The U.S. Securities and Exchange Commission (SEC) settled with proxy advisory firm, Institutional Shareholder Services (ISS), after finding that a former employee traded inside information of how clients were voting their proxy ballots for gifts such as meals and concert tickets.
The SEC charged ISS for failing to safeguard the confidential proxy voting information of clients participating in a number of significant proxy contests. The firm agreed to settle the charges by paying US$300,000 and retaining an independent compliance consultant to examine its internal controls. Without admitting or denying the SEC’s findings, ISS also agreed to cease and desist from future violations.

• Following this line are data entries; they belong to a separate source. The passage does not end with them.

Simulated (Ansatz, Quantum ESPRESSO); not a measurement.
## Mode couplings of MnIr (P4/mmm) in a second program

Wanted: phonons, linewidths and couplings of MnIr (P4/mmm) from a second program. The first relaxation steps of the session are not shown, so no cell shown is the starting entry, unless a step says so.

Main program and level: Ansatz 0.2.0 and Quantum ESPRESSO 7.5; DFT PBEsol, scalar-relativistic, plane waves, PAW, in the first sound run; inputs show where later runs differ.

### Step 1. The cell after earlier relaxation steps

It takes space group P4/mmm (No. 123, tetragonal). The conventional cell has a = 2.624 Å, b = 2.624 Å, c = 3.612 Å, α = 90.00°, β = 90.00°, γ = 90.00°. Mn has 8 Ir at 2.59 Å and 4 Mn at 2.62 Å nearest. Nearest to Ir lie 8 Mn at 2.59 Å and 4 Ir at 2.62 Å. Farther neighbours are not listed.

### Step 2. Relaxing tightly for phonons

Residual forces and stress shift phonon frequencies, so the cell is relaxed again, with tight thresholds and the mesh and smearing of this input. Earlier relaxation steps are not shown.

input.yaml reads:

“Proxy advisors must tailor their controls based on the risks of their particular business in order to protect the integrity of the proxy voting process,” said Julie Riewe, deputy chief of the SEC enforcement division’s asset management unit. “The internal controls at ISS did not adequately address the potential misuse of confidential proxy voting information by firm employees.”
According to the SEC’s order instituting settled administrative proceedings, the breach occurred from approximately 2007 to 2012. It says that ISS failed to establish or enforce written policies and procedures reasonably designed to prevent the misuse of material, nonpublic information by ISS employees; specifically that it lacked sufficient controls over employee access to databases of confidential client vote information.
The SEC reports that its investigation found that an employee at ISS provided a proxy solicitor with material, nonpublic information revealing how more than 100 ISS institutional clients were voting their proxies in exchange for meals, expensive tickets to concerts and sporting events, and an airline ticket.